After Mr. Slade fires Mr. Thatcher, the ghost of his deceased partner, Jack Latham, appears to him, and tells him that he will receive visitations from three other ghosts.

The Ghosts of Christmas Past, Present, and Future appear to Mr. Slade; they resemble three men whose belongings Mr. Slade repossessed that day.

After seeing the visions they show him, Mr. Slade wakes up on Christmas Morning, a changed man.  He gives Tim tickets for a journey across North America and the Pacific Ocean, to visit a doctor, in Australia, whom he believes will heal him.

Mr. Slade also rehires Mr. Thatcher, and promotes him.  He then takes Mr. Thatcher around to give back the property they'd repossessed the day before.   

Finally, Mr. Slade goes to the orphanage where he was adopted, and adopts another boy, and takes him in the way his foster parents had taken him in when he was a boy.

Is this adaptation a prequel or a sequel?  No.

Is this adaptation supernatural?  

Yes, this adaptation is supernatural, featuring ghosts and time travel.
 
Is this adaptation "framed"?  No.

Is this adaptation a musical?  No.

What songs and/or dances are included?  

There is a ragtime animal dance that Henry Winkler and Susan Hogan perform, in which they place their hands under their armpits to form wings, and repeatedly peck at the air on opposite, alternating sides of each other's heads, as if they were birds.

Early in the film, a young man leads a choir of orphaned boys around town, singing carols and asking for donations. This young man is played by Michael Wincott in one of his earliest roles - years before he played Moxica, in 1492 (1992); Top Dollar in The Crow (1994); or Dorleac, in The Count of Monte Cristo (2002).

How attractive and effective is the visual art?  

The set, wardrobe, architecture, and art are good.  It includes old furniture and furnishing, such as a pot-bellied stove and a radio, as well as a historic, World War I poster, from 1917. 

How creative and intense are the transitions, especially when "the Scrooge" is taken from one time and/or place to another? 
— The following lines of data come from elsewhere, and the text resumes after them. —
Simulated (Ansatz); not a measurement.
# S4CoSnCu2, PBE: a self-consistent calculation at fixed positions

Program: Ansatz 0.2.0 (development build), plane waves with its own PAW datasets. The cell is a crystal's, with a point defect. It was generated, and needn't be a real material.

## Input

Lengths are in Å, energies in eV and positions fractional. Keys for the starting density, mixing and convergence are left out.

The transitions are adequate.

What aerial and/or nap-of-the-earth footage is included?  

I don't remember any... Of greater interest are the historical items in this period drama.

What use is made of background extras?  

Effective use of background extras is made. For example, when the boys' choir is seen caroling, the streets seem to be filled with last-minute shoppers, as might be expected in a commercial district on Christmas Eve. Also, numerous unemployed men appear outside the Alden Granite Company where they lost their jobs. There are also several parties, at which there seem to be plenty of people.

How creative and intense are the transitions, especially when "the Scrooge" is taken from one time and/or place to another?  

The transitions are effective.

What is the most remarkable thing about this adaptation?  

The most remarkable thing about this adaptation is, perhaps, seeing Henry Winkler 1) in a role other than "the Fonz" on "Happy Days," and 2) old, which doesn't work for me, after all of the hours I spent watching "Happy Days."  Henry Winkler will always be "the Fonz" to me.

What extras are included on the DVD?  

The DVD includes a featurette, which is an interview with Henry Winkler, in which he mentions the year 2013.